That principle is better known nationally as the "community schools" model — and it's about to get the endorsement of a newly-formed, powerhouse coalition of labor unions, faith-based groups and social justice organizations who see it as a new organizing principle for the Los Angeles Unified School District.

The coalition, known as "Reclaim Our Schools L.A.," envisions replicating the "wraparound services" already in place at some L.A. Unified schools — like at Garfield High's "Wellness Center," where a non-profit provider offers physical exams, family planning and mental health services — on campuses across the sprawling district.
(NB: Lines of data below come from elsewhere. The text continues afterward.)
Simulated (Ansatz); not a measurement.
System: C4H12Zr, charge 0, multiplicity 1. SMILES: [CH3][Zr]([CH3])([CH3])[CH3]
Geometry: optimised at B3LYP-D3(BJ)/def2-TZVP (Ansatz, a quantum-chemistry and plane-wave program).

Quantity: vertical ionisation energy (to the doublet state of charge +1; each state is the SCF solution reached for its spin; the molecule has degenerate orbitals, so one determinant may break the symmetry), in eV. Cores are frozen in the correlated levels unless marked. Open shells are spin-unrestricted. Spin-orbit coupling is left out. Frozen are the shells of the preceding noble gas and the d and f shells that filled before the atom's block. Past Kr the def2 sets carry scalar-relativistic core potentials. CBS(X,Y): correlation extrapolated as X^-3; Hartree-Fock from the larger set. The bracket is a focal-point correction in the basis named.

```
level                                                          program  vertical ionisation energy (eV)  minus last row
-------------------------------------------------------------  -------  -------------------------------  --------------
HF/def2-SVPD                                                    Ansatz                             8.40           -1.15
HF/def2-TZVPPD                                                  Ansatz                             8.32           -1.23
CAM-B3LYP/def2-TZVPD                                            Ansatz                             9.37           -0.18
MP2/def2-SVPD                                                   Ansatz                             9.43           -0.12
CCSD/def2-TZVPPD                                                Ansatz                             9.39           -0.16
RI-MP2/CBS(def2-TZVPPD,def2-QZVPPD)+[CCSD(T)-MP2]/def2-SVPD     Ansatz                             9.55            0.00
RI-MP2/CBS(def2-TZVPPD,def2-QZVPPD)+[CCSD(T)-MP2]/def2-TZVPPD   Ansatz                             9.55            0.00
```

"We want to build the schools to be the hub of those communities," said Patricia Castellanos, deputy director of the labor-aligned Los Angeles Alliance for a New Economy (LAANE), which is part of the coalition. "They're, in most cases, right down the street from us. Unless you have kids, the schools' neighbors don’t really engage otherwise. That [school] should be an anchor for those communities and for those parents."

The idea is far from new; as early as 1889, Chicago's Hull House brought educational and social services for immigrant families under one roof. But in the last decade, the New York City, Philadelphia, Oakland and Cincinnati school districts have rolled out reform initiatives under the banner of "community schools."

Reclaim Our Schools wants to add Los Angeles to that list. How exactly coalition members plan to do it is not yet clear; their vision document is more an outline of principles than a concrete action plan. Coalition members do plan to meet with L.A. Unified leaders and hold a community forum in the coming months.

"This group actually has a vision for, over a period of some time, moving the entire district to being a community school district," said Alex Caputo-Pearl, president of the United Teachers Los Angeles (UTLA) teachers union, which is part of the coalition.

It's not only wraparound services that Reclaim Our Schools coalition hopes to bring to L.A. schools. To them, according to the vision document, a true "community school" also teaches using a "culturally-relevant" curriculum, sets progressive student discipline policies, cares more about experienced teachers than test scores and attempts to create "authentic" relationships with parents.

Castellanos and Caputo-Pearl said the coalition's primary focus is on district-run schools in L.A. Unified. But what about charter schools operating in the district?

Reclaim Our Schools L.A.'s visioning document criticizes the "simplistic narrative forc[ing] all stakeholders in the public education system to take sides in an increasingly acrimonious debate."

But the document also makes it clear the coalition's primary aim is to address L.A. Unified's shortcomings and bolster the district's attempts to boost its enrollment amid increasing competition from charters.

"Could a charter school fit under this model? I think so," Castellanos said. "I don’t see a reason why a charter school could not carry out a similar model so long as they are also being held to the same standard as public schools."

"If charter schools want to be a part of the conversation, we’re not opposed to that," Caputo-Pearl said. "But the community groups and labor organizations that are part of the Reclaim Our Schools L.A. coalition, are very aware of the challenges that unregulated charter growth poses to LAUSD."

The Reclaim Our Schools coalition is comprised of labor unions or labor-friendly organizations, such as UTLA, LAANE, the California School Employees Association and SEIU Local 99.

But it's also comprised of faith-based groups — like Clergy & Laity United for Economic Justice and the Southern Christian Leadership Conference of Southern California — and activist organizations like the NAACP, Coalition for Humane Immigrant Rights of Los Angeles (CHIRLA), Grassroots Coalition for the Schools LA Students Deserve and Alliance of Californians for Community Empowerment.

The coalition is planning a launch event at Dorsey High School in the Crenshaw neighborhood on Thursday afternoon.